If this sounds to you like an idea unlikely to garner either strong opposition or passionate support, then you're in for a surprise. NWNW has inspired controversy from the very start, with seemingly every Black woman in social media weighing in with either support or disdain. Even NPR has covered this story.

To listen to Karazin and (some of) her followers (it's complicated because even the NWNW camp has plenty of different opinions), the No Wedding No Womb movement is all about the children. The NWNW website clearly states that it is not an abstinence program but a movement "directed to the black community to take action against the rampant births of children who are born without physical, financial and emotional protection. It is a call for accountability for both MEN and WOMEN to be mindful of the huge responsibility and privilege they have when bringing a child into the world." Karazin argues that the movement is sorely needed because of the 72% out of wedlock birthrate in the black community. This is especially problematic, argues Karazin, because it means that a lot of Black kids will grow up without fathers, which is troubling because growing up without a father is a risk factor for violent crime. Karazin cites David Popenoe, who, in "Life Without Father" (written in 1996), cited research showing that

  • 60 percent of America's rapists came from fatherless homes
  • 72 percent of adolescent murderers grew up without a father
  • 70 percent of long-term prison inmates are fatherless.

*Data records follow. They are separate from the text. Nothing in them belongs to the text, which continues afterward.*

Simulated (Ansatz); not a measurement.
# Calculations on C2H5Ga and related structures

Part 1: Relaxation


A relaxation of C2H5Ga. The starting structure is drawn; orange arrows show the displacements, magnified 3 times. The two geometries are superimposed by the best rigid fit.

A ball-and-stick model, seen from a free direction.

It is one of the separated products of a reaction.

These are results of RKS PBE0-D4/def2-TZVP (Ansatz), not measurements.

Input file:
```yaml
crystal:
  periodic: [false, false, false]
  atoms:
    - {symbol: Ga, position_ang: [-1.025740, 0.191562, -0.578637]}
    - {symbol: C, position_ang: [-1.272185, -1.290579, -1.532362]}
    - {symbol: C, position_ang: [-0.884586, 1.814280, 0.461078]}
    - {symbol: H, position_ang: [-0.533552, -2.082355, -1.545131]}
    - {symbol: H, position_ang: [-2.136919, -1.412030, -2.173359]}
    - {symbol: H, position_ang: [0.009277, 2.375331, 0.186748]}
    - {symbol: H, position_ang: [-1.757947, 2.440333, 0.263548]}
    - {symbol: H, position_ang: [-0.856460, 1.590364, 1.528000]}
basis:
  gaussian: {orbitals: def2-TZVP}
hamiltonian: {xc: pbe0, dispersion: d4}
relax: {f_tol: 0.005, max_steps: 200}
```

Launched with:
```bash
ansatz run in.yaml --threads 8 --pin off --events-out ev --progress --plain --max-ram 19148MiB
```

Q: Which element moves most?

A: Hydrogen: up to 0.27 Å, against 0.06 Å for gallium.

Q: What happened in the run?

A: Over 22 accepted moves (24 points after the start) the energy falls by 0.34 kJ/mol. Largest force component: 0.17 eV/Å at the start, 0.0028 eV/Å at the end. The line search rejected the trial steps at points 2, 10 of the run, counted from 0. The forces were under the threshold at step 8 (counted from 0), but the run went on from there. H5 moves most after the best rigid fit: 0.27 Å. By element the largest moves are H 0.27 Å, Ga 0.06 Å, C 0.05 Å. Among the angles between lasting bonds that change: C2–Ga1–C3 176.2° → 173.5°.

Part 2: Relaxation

These and other data are persuasive. Though many single Black moms are adequately and capably supported by extended family and friend networks, it is also true that many single, Black moms (like many single White moms) struggle financially and in other ways. Kids from these families struggle too, and not just in terms of violent crime. From a purely empirical perspective, there is little doubt that two-parent families are better for children.

And yet, the NWNW movement troubles me in a variety of ways.

Before anyone gets a different impression, I am not against No Wedding No Womb (NWNW). I want everyone to have as much choice in their life as possible (as long as it does not interfere with safety or other people's choice), so if Black women, or women in general, or white men for that matter, want to rally around abstinence or safe sex or interracial relationships (all of which have been used to describe NWNW) or just plain marriage, then I generally try to either be supportive or get out of the way.

And yet, I can't.

One problem is that because Karazin runs a site about interracial relationships (Beyond Black and White), NWNW seemed to initially mostly target Black women interested in interracial relationships. Karazin and others have worked hard to clear up this "misunderstanding". The movement targets all Black women, they explain, and it is not against Black men. This is in the FAQ. And I believe it. And yet, there's still a lingering sense of paternalism about a movement in which some (often more educated) women (and some men) tell other (usually less educated) women how to live their lives, as though women who have children out of wedlock did so because they were not smart enough to figure out that it wasn't a good idea, as though being told (by the media) that it isn't a good idea is now going to persuade them to change their ways.

But my main concern isn't that NWNW isn't going to work, it's that it will work, not much but just enough for more money to be spent and an entire PR campaign to be developed for the purpose of persuading Black women to not have children out of marriage. I'm concerned because I'd really much rather that all the energy that went into creating and publicizing the NWNW movement would have been spent on social change.

Real solutions -- the ones that make a substantial and lasting impact-- must address systems change, not individual change. First we have to identify systemic (rather than intrapersonal) causes of racial inequity. Then we have to figure out how to change the relevant system so that it promotes rather than detracts from racial equity. People will change to accommodate a different social system. If you change the system, individual change will follow. Take, for example, the education system, which is also yielding significant racial inequity. We could tell Black kids to study harder (and it wouldn't be bad advice), but that wouldn't really solve the problem because the property-tax based system is racially biased at the core (Black neighborhoods generally have fewer wealth, which translates to a lower tax-base and, therefore, less money for the schools). Rather than trying to inspire Black families to work harder, we could devote our resources to reforming the education system so that it is not funded by property tax. This is systems change. The civil rights movement was a big systems change. It opened up career and lifestyle opportunities that did not exist. We need another one.

My point is that Civil Rights movement focused on systems change, not on helping black folks make the best of Jim Crow. State-supported segregation is gone but many systems, including the education system, continue to be racially biased. There's nothing about the value of education that black youth haven't heard 100 times. They just don't trust the education system to deliver on its promise. And their distrust is not irrational, because the odds are stacked against them. Sure, some are making it. Some always have. W.E.B. Dubois made it in the late 1800s. Frederick Douglass made it before him. There are always exceptions. And we always love them. They allow those who are exceptional to celebrate their own success, in part by seeing themselves as superior to those who weren't able to get as far. And for the power brokers, the exceptions are incontrovertible proof that the system is not biased, that anyone can succeed, that there is no reason to change anything.

But there IS a reason to change the system, and we need to work to make it happen, because the history of social change is that it doesn't happen by itself. And for all its good intentions, No Wedding No Womb not only doesn't aim at systems change; it distracts from it. Whatever good may come of it, that's a very serious problem.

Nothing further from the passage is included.